What is a Delta table in Databricks?

Pubudu Dewagama
Tributary Data
Published in
5 min readFeb 13, 2023
Photo by Markus Winkler on Unsplash

Delta tables are a new type of table in Databricks that provide a powerful and efficient way to work with big data. They are optimized for fast, read-intensive, large-scale data processing and are ideal for use cases such as data lakes.

A Delta table is essentially a versioned version of a data lake table that is stored as a collection of small data files in a hierarchical file system, rather than as a single monolithic file. This allows for fast, incremental processing and enables you to keep track of changes to the data over time.

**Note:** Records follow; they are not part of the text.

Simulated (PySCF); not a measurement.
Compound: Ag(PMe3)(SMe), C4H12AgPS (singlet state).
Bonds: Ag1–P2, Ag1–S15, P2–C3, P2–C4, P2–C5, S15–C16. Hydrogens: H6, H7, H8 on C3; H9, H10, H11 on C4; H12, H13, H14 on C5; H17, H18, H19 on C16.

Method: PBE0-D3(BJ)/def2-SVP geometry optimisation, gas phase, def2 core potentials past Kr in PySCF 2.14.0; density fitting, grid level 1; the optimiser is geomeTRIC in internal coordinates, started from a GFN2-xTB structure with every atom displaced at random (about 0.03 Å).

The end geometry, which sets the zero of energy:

Delta tables also offer a number of other advantages over traditional data lake tables, such as:

  • ACID transactions: Delta tables support ACID transactions, which allow you to update, delete, or insert data in a safe and consistent manner, even when multiple users are accessing the same data simultaneously.
  • Data versioning: Delta tables automatically version each change to the data, so you can roll back to any previous version if necessary.
  • Data management: Delta tables provide a number of built-in data management features, such as automatic data pruning and compaction, which help you keep your data lake organized and optimized for performance.
  • Efficient queries: Delta tables are optimized for fast querying, even over large datasets. They also support predicate pushdown, which allows you to filter data at the storage layer before it is loaded into memory, making your queries faster and more efficient.

Overall, Delta tables provide a powerful and flexible way to store, manage, and process big data in Databricks, and are a great choice for data lake use cases.

In the next sections, I will discuss the key areas of the Delta Tables.

  1. Create a Database in Datalake
  2. Delta Table creating using PySpark
  3. Delta Table creating using Spark SQL
  4. Delta Table creating using Dataframe
  5. Display data of Delta Tables
  6. Describe Delta Tables
  7. Drop Delta Tables
  8. List Delta Tables
  9. Rename the columns of the Delta Tables
  10. Roll back delta table to previous version

Now we will see how we can implement each and every step:

  1. Create a Database in Datalake: In this step, you would typically define a database in your Datalake where you plan to organize and store your Delta tables. This step ensures that your tables are logically grouped within a specific database.
spark.sql("create database if not exists landing")

Method 1: Using PySpark

Using PySpark, you can create a Delta table, which is a versioned and transactional table. Delta tables enable easy management of data versions, ACID transactions, and efficient processing with features like schema evolution.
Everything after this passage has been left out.